The JLPT N5-N1 Study Guides

Difficulty:  ☠ ☠ – ☠ ☠ ☠ ☠ ☠

Rating:  ✫ ✫ ✫ ✫

This one is sort of cheating as it’s not really a textbook as much as a study guide for the Japanese Language Proficiency Test (JLPT) But honestly… if you are taking studying Japanese seriously, I HIGHLY recommend looking at these sooner or later. You won’t really be taught anything by them, but it’s useful to keep them nearby as a metric for how far you are progressing in your studies! Currently my end goal is N3-N2…. though I’m probably closer to N5.

PS: Just make sure to remember N5 is the EASIEST test and N1 is the HARDEST test… REMEMBER THIS! Lest you face the trauma of feeling your 2 years studying was completely wasted as you don’t even understand the questions on the easiest test let alone the answers! (somewhat experienced)

Remembering the Kanji

Remembering the Kanji

Difficulty: ☠ ☠

Rating:  ✫ ✫ ✫

Okay, you see this one on every post regarding learning Japanese, so of course I had to include it here too!

Remembering the Kanji is a book about (wait for it) Remembering the Kanji! Funny that eh? Well there are over 10 000 kanji out there and over 2000 you need to know for basic reading so if your memory is only good for remembering every embarrassing thing you said in grade school like mine is, you can use all the help you can get!

I’ll start off with what I like about this book. It claims to help you remember the kanji and it does a pretty good job at it. The concept is fairly simple. It shows you how Kanji isn’t just a bunch of random characters (at least most times) but actually has a lot of repeating patterns called radicals. By understanding the radicals you can start to follow the logic that came in making kanji to begin with. The easiest example. 口 (kuchi) means mouth or opening. Therefore when you see it in other kanji later on it is often tied to being an opening. My personal favourite of course is that if 日 means sun and 月 (Tsuki) means moon, then 明日 (ashita) will mean “Tomorrow” because if the sun comes up, then the moon, then the sun again it’s tomorrow!

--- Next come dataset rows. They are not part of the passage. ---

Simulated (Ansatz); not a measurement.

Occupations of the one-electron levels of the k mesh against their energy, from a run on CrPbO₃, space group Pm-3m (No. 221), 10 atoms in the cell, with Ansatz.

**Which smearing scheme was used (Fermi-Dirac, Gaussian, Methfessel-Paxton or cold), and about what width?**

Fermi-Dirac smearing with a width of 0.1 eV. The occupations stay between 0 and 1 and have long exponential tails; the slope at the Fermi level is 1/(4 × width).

As you can see, when it lines up  like that, it’s pretty helpful. Though occasionally it can seem more like a reaaaaal stretch.

As for why this book has such a low rating? Well I guess it all boils down to what you want to get out of your Japanese studies. If you just want to know how to react to certain signs, stay out of trouble, and that kind of stuff, this book will work great for you, as you’ll instantly know the English word that corresponds with the Japanese kanji. But that strength also has the weakness that you will ONLY know the English word that corresponds with the Japanese kanji.

For those who are just starting, let’s give a basic explanation here. Japanese has three writing systems. Hiragana used mostly for particles, conjugations, and some Japanese words, Katakana used for foreign words or emphasis, and kanji used for most base words. While Hiragana and Katakana are phonetic based (you know what sound they make by looking at them) kanji has multiple readings. Therefore if you just know the definition of the kanji you won’t know how to say it.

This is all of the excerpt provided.